Just when a hardworking farmer could do with some sympathy to help him through the busy spring, he gets the cold shoulder because he is smelling of milk replacer and other unmentionables, writes Denis Lehane
I am a leper at the moment.
Ostracised by the community. Shunned by my family. Castigated in every way you could possibly imagine.
To think I was once a much loved and cherished member of the parish and wider hinterland.
And my crime? What did I do that was so outrageous?
Did I murder the postman?
Did I have a mad passionate affair with the vicar’s wife?
No. Nothing of the kind.
Innocent of all charges, I assure you.
My only crime it would seem, is in rearing a handful of hungry calves.
My only crime is being up to my armpits in milk replacer and other kinds of unmentionable stuff for the past few weeks.
My only crime, dear friend, is in not quite smelling of roses, from morning till night.
As any fellow with half a clue will tell you, those of us involved in the business of rearing calves can become seriously stinky.
This, alas, is true, and unavoidable, unless you can dress yourself in protective gear, like the scientists did in Chernobyl.
Calf rearing is a smelly job, and the smell gets everywhere.
More frustrating, no matter how many types of soap you use, no matter how many times you visit the wash basin during the day, I have found, down through the years, that nothing can rid you of the smell.
So, when you return to the house after your adventures in the yard, you can never quite rid yourself of the yard.
“Oh, papa dear,” my children will cry, when I enter the house after a
day or wrestling with the calves, “you do stink quite profusely.”
“And what can I do about it?” I will reply, in sweat and frustration.
For at such times, I can be worn out from bathing and general hosing down.
Worse again, whereas you could once happily walk into a bank, public house, or tearoom, without an eyelid being batted, or a nose cocked if the smell emanating from you was anything less than delightful, it’s a different story these days.
Oh yes, ’tis all about sniffing out the poor man smelling of calf business nowadays.

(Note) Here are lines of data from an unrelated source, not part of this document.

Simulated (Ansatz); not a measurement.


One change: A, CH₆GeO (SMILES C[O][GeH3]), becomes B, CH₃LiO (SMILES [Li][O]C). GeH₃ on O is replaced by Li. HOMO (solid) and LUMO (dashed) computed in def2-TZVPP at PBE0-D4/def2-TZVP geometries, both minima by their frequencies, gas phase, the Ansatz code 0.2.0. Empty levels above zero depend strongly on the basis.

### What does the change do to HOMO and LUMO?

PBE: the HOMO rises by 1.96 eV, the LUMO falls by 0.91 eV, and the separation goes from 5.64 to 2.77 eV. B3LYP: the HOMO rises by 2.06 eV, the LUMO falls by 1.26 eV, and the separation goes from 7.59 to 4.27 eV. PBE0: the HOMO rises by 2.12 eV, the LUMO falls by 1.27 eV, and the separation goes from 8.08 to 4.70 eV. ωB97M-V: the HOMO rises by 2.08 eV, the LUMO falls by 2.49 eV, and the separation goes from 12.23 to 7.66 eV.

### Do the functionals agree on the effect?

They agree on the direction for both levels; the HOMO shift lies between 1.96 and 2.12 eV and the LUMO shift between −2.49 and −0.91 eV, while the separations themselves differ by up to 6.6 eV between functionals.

As soon as you enter the premises, you get the impression that most would prefer you left it again.
Noses start to twitch to the point of going out of joint.
People have gone mighty sensitive to smells, and unfortunately not every farmer can go around smelling like Yves Saint-Laurent in the middle of a busy spring.
Worst of all, and most tragic, is when this trouble hits the family home, or more pertinently, your bed.
All I’m saying is this, at the very time of the year when a fellow could do with a kiss and a cuddle, after a hard day in the yard, ’tis the direct opposite we might receive.
It can be the cold shoulder on the cold night, for the man smelling of milk replacer.
I’m telling you, the months of February and March can be nights of great lonesomeness and isolation for the farmer.
There is plenty of action in the yard, but damn all happening in the bed.
To put it bluntly, what I’m calling for today is a bit of compassion and understanding for the hard working farmer who isn’t quite smelling his best at the moment.
It isn’t criminal activity we are involved in, ’tis only the rearing of a handful of calves.